Meta, the social media company formerly known as Facebook, is in some hot water. One would think that a company making multiple billions of dollars a year would invest in technology to ensure that consumer data was being used properly and protected from any breaches.
If they could not ensure that data would not be misused, then by all means the company would do all they could to cooperate and make sure this could not continue, right? It has now become obvious that Meta allegedly did not feel the need to protect consumer information or to cooperate once it was discovered that there were issues, according to a recent lawsuit.
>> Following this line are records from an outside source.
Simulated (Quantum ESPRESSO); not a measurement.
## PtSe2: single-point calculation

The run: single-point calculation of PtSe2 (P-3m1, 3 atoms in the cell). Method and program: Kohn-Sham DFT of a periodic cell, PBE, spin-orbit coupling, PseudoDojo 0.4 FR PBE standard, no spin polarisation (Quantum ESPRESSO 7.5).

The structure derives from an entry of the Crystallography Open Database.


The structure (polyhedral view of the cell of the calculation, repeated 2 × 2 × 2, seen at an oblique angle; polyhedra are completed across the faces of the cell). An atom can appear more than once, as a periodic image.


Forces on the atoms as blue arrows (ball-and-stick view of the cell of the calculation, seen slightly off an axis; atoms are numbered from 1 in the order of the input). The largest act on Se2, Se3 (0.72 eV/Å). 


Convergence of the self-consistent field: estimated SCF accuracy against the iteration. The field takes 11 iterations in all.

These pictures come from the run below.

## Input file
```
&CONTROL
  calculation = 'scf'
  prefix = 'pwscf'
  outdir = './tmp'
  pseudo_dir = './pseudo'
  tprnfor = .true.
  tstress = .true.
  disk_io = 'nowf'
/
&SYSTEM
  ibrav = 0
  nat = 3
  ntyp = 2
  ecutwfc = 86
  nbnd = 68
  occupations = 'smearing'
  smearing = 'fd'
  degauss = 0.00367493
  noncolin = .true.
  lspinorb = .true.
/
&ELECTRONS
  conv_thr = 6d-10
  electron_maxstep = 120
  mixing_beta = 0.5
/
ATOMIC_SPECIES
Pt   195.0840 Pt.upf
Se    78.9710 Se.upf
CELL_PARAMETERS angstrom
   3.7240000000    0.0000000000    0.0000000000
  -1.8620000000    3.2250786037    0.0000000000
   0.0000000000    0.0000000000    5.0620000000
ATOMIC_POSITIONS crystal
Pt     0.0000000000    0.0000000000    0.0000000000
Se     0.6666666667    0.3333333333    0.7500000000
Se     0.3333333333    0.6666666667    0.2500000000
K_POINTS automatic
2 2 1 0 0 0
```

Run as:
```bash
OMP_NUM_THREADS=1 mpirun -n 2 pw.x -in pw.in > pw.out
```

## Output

Back in 2018, an entire four years ago, Facebook’s CEO wrote a post assuring users that an audit would be performed of third-party apps produced by and used on the platform. It should be noted that the findings of this audit were never officially released by the company. This assurance from the CEO came after yet another Facebook scandal over data misuse by the company Cambridge Analytica. According to a SEC complaint, Facebook had known about Cambridge Analytica misusing Facebook user information as early as 2015 but failed to act for three years until this was uncovered. The SEC’s complaint further explained that,
“From 2016 until mid-March 2018, Facebook presented the risk of misuse of its users’ data as merely hypothetical. In fact, Facebook had already become aware by December 2015 that a researcher had improperly sold information related to tens of millions of Facebook users to data analytics firm Cambridge Analytica.”
Facebook knowingly hid the fact that there was a data breach from its users for years, which isn’t great for its reputation.
Two documents found here and here were finally unsealed on September 15, 2022 in California, shedding more light on this situation. They showed that Facebook allegedly refused to comply with the plaintiff’s requests for as long as possible, intentionally making it very difficult to conduct a thorough discovery.
So, what was the company trying to keep hidden for so long?
First, Cambridge Analytica was able to harvest user data to be used for voting experiments, without the user’s consent. If Facebook had acted back in 2015 when alerted, this may never have happened or at the very least would not have continued for years.
Second, two well-known applications, Yahoo and Zynga, were applications on Facebook’s platform that were given the ability to harvest information, including some of a sensitive nature, from many more people than had even used the applications. This is obviously problematic.
Facebook, a company that rebranded to Meta in October 2021, allegedly did so in order to put its marred past behind it. With more and more information coming out about user data misuse, and troubling business dealings, it appears that the past may be back to haunt it.
What will Meta do next? Who’s to say, maybe they will take steps to address these concerns. Or maybe they will sweep it under the rug and try rebranding again. What could possibly go wrong?